Exclusive: ANZ CIOs are not keeping up with change
FYI, this story is more than a year old
Too many CIOs and CTOs at major corporates are running the risk of becoming irrelevant because they haven’t moved with the times.
That’s the verdict from Richard Earl, founder and managing director of IT recruitment company Talent International, the largest technology recruitment company in Australia and New Zealand.
Earl says the role of the CIO is changing dramatically, but CIOs and CTOs at many corporates across Australia and New Zealand have failed to move with the times.
“Up until a couple of years ago, the average CIO went in, maintained business as usual, probably bought from IBM and Accenture and keep it all safe.
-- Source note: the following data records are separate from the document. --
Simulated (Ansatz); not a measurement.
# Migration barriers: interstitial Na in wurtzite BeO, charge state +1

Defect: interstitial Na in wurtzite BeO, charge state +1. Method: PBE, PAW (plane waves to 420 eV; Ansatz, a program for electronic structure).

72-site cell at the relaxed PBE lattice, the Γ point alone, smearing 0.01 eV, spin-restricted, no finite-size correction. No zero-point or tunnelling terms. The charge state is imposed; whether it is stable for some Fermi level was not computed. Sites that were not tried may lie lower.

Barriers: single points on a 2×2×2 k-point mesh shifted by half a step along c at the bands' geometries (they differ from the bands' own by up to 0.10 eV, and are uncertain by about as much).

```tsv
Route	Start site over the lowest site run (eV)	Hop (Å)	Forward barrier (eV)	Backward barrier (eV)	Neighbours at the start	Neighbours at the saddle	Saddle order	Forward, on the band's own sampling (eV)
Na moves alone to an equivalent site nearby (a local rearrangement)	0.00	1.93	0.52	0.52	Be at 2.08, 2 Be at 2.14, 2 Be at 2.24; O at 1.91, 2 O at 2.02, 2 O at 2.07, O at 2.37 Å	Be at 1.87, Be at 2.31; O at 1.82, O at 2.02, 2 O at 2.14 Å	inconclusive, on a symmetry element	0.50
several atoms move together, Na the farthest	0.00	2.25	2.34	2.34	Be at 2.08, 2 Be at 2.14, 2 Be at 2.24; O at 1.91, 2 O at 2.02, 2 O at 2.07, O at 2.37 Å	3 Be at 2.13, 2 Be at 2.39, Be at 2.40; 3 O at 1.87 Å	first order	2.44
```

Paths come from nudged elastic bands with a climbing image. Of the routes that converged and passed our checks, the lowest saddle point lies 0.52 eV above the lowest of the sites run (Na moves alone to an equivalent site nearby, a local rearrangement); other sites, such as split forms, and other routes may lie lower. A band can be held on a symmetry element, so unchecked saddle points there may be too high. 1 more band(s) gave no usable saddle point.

“That doesn’t cut it anymore. With the technology that is available and the changes that have occurred, CIOs have to be visionary and innovative as well as maintaining business as usual.”
Earl says that means CIOs and CTOs now need to be ‘a different breed of person’, no matter what the size of their business.
“They need to be very aware externally of what’s going on, be aware of what’s happening with technology and needs to position their business for the future, or risk becoming irrelevant.
“A new type of character is certainly required.”
Earl says despite the constant lip service to the changes required in CIOs, too many large corporates still have ‘the old school CIO’ running their affairs.
“There are a lot of CIOs historically who were not particularly au fait with technology,” he says.
“They were administrators. They paid consultants lots to come in and do all that thinking for them.
“But the modern CIO has to be in touch with what is happening, they have to understand big data and the opportunities it presents. They have to understand the internet of things, because there is phenomenal change ahead of us.”
Earl says no matter what the sector, change is a given.
He cites the example of the insurance sector, which he says will change dramatically over the next two or three years as artificial intelligence and data collection comes increasingly into play.
“And we’ll see that industry go online, self-assessments and also the use of sensors amongst their customers.
“There are all sorts of industries like that that are going to experience massive disruption or massive change. Whether you are in the accounting professional, legal, insurance, healthcare is another one that is really going to go into the cloud. So everyone has to be prepared for it and recognise it.”
Earl says company boards also need to recognise that the CIO or CTO ‘is probably the most important person you are going to recruit’ and finding the right person for the role will attract other smart people, rather than losing them to ‘trendy tech firms’.
“You have to see [a CIO appointment] as a fixed term project almost.
“You probably don’t want someone in that role for too long, but you do want a minimum amount of time. So you have to see it as a major investment and get the right people – and look after them.”
Earl’s comments come following the addition of a ‘Most Disruptive CIO/CTO’ award to Talent International’s Talent Unleashed Awards, which have Richard Branson, Apple co-founder Steven Wozniak and New Zealand EY Entrepreneur of the Year 2014 Dan Radcliffe as judges.
“This award recognises the growing necessity for individuals in these roles to innovate their business systems and harness technology so that they not only grow, but survive,” Earl says.
He says he hopes the category will help highlight the changes needed for CIOs and recognise those who are doing well.
Last year’s Talent Unleashed Awards saw two Kiwi winners across the seven Asia Pacific award categories, with Frances Valintine's MindLab winning the Best Start-Up Award. Several UK categories are also included in the awards, which culminate in an awards ceremony in Sydney in September.
The awards will see two budding entrepreneurs winning a trip to Branson’s Necker Island.
Entries for the awards, including the Most Disruptive CIO/CTO close Monday 17 August.